Why Do People Think Passive Investment Means "Set It and Forget It"?

in #hive-1679226 months ago

Does the majority of people understand what passive investments mean? I'd argue that most don't, or have unrealistic expectations regarding this type of investment and what "passive" really means.

I'd also argue that if more would understand what passive investments mean and apply it correctly, less people would be poor or just getting by with their lifes.

Passive investments or passive income have been almost glorified during recent decades, but in a way that people interpret as "set it and forget it". A form of capitulation either to laziness or to lack of knowledge or responsibility.

Some would say there are pure passive investments, for example, S&P500, which on average goes up 8% yearly. But is it? I don't know how this is in other places, but in my country bank deposits up to a limit are guaranteed, but capital investments are not. So what happens if the brokerage firm goes under? You've lost your investment, right? So you must at least keep an eye on market systemic risks and signs of problems with the brokerage firm (which isn't easy).

In the US I think you can buy that as part of your retirement plan (I don't know details, so don't quote me on that), probably with some protection. But even that is a matter of choosing the best investments over time so that at the end of your career you have enough funds there...

If you go with a managed account, then it's passive for you, but it's not really passive investing, and you pay for having your account managed. You also pay forms of commissions for investing in hedge funds, mutual funds, ETFs, etc.

Let's move to Hive. What is considered the best passive income currently on Hive? HBD in savings, right?

Say you add 10,000 HBD to savings at 20% APR, considering it a passive investment. Is it ok to ignore this investment for, let's say, 5 years, and return to collect the interest then?

Let's see...

  • 3 years ago there was no interest on HBD in savings (not developed yet)
  • the interest is not fixed and can be changed at any time by the majority of top witnesses signalling to a different rate
  • debt ratio can go above 30% and then no interest will be paid out and the conversion to 1$ worth of HIVE is no longer guaranteed by the blockchain

So, do you think it's wise to make such an investment and return after 5 years to collect the interest and maybe the principal too?

The same idea (with deeper concerns) applies to other stablecoins and return offered on them. Would you invest in such a stablecoin on the principle "set it and forget it", knowing regulations will come that will most likely affect them? What if someone would have invested in BUSD this way 3 years ago with the plan to come back after 10 years only to find out BUSD is no more... At least not backed by anything or anyone.

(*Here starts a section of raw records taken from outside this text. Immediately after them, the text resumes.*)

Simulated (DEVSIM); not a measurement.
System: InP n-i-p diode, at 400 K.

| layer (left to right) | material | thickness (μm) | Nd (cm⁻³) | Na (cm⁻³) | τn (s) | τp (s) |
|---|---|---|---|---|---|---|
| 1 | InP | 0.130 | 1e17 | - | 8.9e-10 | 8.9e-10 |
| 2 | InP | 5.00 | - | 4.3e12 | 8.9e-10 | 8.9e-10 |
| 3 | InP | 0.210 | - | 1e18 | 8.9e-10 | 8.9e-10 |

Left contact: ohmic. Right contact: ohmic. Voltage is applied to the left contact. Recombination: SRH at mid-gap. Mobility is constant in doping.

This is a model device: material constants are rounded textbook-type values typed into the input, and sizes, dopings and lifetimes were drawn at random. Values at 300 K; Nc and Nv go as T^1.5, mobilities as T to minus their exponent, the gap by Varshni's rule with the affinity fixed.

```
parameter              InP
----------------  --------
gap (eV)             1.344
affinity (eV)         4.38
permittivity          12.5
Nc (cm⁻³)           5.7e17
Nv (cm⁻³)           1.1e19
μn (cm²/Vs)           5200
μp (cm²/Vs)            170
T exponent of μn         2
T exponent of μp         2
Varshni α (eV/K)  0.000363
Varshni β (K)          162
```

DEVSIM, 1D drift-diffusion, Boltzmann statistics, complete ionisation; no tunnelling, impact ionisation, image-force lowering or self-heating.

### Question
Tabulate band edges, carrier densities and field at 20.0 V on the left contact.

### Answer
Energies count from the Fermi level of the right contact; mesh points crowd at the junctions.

What I understand by passive investment is something that doesn't need regular actions after it grew big enough to be self-fueling, but at the same time it needs occasional supervision and adjustments, and if required, more decisive actions.

There are three phases for a passive investment, from my point of view:

  • the growth phase, characterized by micromanaging, regularly adding more funds and compounding
  • the mature phase, when it becomes self-fueled and starts delivering significant ROI
  • the end phase, when, despite the self-fueling capacity of the passive investment, the base investment is in big trouble and a gradual (or abrupt) exit is probably recommended - most people would be in denial about this phase (maybe even me), that's another reason why most people are not rich

Treating a passive investment as a "set it and forget it" investment (encouraged by all the automation we got used to), is probably one of the biggest mistakes, other than not being consistent and determined in developing the passive investment while it's still in the growth phase, and draining it before it matures.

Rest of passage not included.